Posted on July 18, 2013

Hispanic Influx Causes Tensions with Blacks

Dahleen Glanton, Daily Press, July 17, 2013

In a region where race relations traditionally have been defined in terms of Black and White, an influx of immigrants to the Deep South in the last decade has upset the delicate cultural balance and created tensions among longtime residents and new ethnic groups.

The changing demographics have forced the South to again confront its prejudices as it becomes home to unfamiliar cultures. This time, however, the resistance has come not only from whites, but the region’s largest minority group, African-Americans.

“There are tensions between whites and Blacks, between whites and Hispanics, and between Blacks and Hispanics,” said Walter Farrell Jr., associate director of the Urban Investment Strategy Center at the University of North Carolina. “In rural areas, in particular, there has been such minimal diversity in the past, and now this quick influx of immigrants is changing the cultural fabric of these conservative communities.”

Alabama’s Hispanic population more than tripled in the last decade to 75,830, though that represents less than 2 percent of the overall population. In 1999, Georgia counted 239,000 Hispanics, representing 9 percent of the population, compared to African-Americans who represent 27 percent. Hispanics comprise 1.4 percent of the population in Mississippi, 2.4 percent in Louisiana and 3.2 percent in Arkansas, according to the new census.


In Georgia, Black legislators recently defeated a bill supported by the governor to broaden the state’s “minority” designation to include Hispanics. The bill would have allowed Hispanics, whose population in Georgia increased by at least 120 percent since 1990, to be included in tax breaks for companies that hire minority contractors.


“We were not comfortable amending laws that originally were passed to aid racial minorities, such as African-Americans and Native Americans, who have a long history of being discriminated against,” said Rep. Bob Holmes, a member of the state’s Legislative Black Caucus. “There is growing competition between Blacks and Hispanics, and in the South, it is going to get worse. We know that they have escaped from poverty and we want them to have a better life here, but not at the expense of African-Americans.”


As ethnic businesses thrived in Atlanta’s suburbs, several towns have been sued over ordinances requiring that all business signs be primarily in English. Opponents argue that the rules discriminate against Chinese, Vietnamese and Hispanic immigrants.

Local officials counter that the ordinances are needed so emergency personnel, such as firefighters and police, can easily identify businesses.


Other clashes have involved religion.

Somali refugees who are Muslim walked off their jobs at a College Park, Ga., chicken processing plant recently because they were denied breaks needed to pray. Another group of Muslims quit their jobs assembling cellular telephones at a Solectron Corp. plant near Atlanta because they could not take time to pray. A dozen Somali employees were fired from a Hertz rental car facility at Hartsfield International Airport in Atlanta for not complying with the company’s policy prohibiting loose-fitting clothing and long dresses.

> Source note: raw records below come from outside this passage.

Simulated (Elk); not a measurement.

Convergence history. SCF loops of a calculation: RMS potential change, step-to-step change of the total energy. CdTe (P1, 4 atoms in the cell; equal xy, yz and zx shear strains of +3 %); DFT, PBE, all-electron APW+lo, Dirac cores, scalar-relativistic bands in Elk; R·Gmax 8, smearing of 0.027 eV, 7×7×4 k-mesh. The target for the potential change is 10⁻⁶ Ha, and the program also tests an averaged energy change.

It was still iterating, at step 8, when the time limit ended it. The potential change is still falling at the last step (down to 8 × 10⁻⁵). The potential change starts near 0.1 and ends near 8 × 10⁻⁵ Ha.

All three cases were later resolved in favor of the Muslims.

In Mississippi, a Muslim man won an appeal to the state Supreme Court allowing him to slaughter sheep, goats and cows on his farm in accordance with Islamic law. The agriculture commissioner had sought to shut down the slaughterhouse, saying it was a health hazard.


The most far-reaching case, one that could have national implications, involves a Mexican immigrant in Alabama who sued the state to let her take the driver’s license exam in Spanish.

Though Martha Sandoval, who works as a house cleaner in Mobile, already has won her challenge to Alabama’s “English-only” rule, the U.S. Supreme Court is expected to decide this summer whether she had the right to sue the state.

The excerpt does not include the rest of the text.